Elastic Search
vikash-agrawal
Posted on August 3, 2021
What is Elastic Search
Elastic Search is one of the most powerful search engine, which provides following functionality:
- Full Text Search
- Analyze metric and performance data (APM: Application Performance Management)
- Receiving events from any of the application
How does Elastic Search work
Elastic Search works with the document in the form of JSON, containing the list of fields and nested fields along with the corresponding values.
Elastic Search enables the functionality over the REST API, with request response format.
Elastic Search is written in java built on top of Apache Lucene.
Elastic Search Stack
- Elastic Search
- Kibana:
- An analytic and Visualization Platform to monitor the performance of application, Elastic Search Cluster,
- Also provides platform for machine learning.
- Log Stash
- A data processing pipeline.
- The data received can be customer data, application logs from any kind of source like file, kafka, database etc.
- The data processed and shipped to any destination like kafka, elastic search.

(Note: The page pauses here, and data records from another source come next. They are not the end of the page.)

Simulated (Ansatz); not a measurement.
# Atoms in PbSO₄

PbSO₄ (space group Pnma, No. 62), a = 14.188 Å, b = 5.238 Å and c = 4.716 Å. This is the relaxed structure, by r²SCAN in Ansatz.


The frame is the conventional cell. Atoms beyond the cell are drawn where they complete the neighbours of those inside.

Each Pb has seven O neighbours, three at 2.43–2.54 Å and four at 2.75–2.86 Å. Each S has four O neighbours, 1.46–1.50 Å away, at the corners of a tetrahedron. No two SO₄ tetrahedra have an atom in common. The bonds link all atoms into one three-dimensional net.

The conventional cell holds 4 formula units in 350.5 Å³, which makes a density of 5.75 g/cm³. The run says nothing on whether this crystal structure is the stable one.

- The Log stash goes through following:
- Input
- Filter
- Output
- Each of these steps is enabled through the plugins.
- Beat: Light wight data shipper installed in the application server.
- File Beat: Send the logs.
- Metric Beat: Collects and sends the application/service level metrics
- X-Pack: Adds additional functionalities on top of Elastic Search and Kibana, like:
- Authentication by integrating it with LDAP.
- Authorization
- Define alerts, trigger emails etc on performance monitoring.
- Machine learning e.g. Abnormality Detection, forecast future value etc.
- Elastic Search SQL, good to send SQL to ES over the http and JDBC.
Installation
Mac
- Download the Elastic Search latest from the elasticsearch-download
- Download the Kibana through one of the following steps:
- kibana-download
- Brew
brew tap elastic/tap
brew install elastic/tap/kibana-full
if you happen to see any error, follow the instructions as mentioned in the error message.
e.g. if the error is due to xcode then
xcode-select --install
Post Installation
GET /_cat/nodes?v
GET /_cat/nodes?v=true&h=id,ip,port,v,m&pretty
# return just process
GET /_nodes/process?pretty
# same as above
GET /_nodes/_all/process?pretty
Sharding and Scalability
- Elastic search data is stored in the index.
- Elastic Search Data in the given index is stored in the shards.
- 1 TB of data can be stored in a cluster of more than one nodes with 500 GB hard disk capacity.
- Each shard is kind of independent index and actually an Apache Lucene Index.
- The size of the shard would increase based on the index size.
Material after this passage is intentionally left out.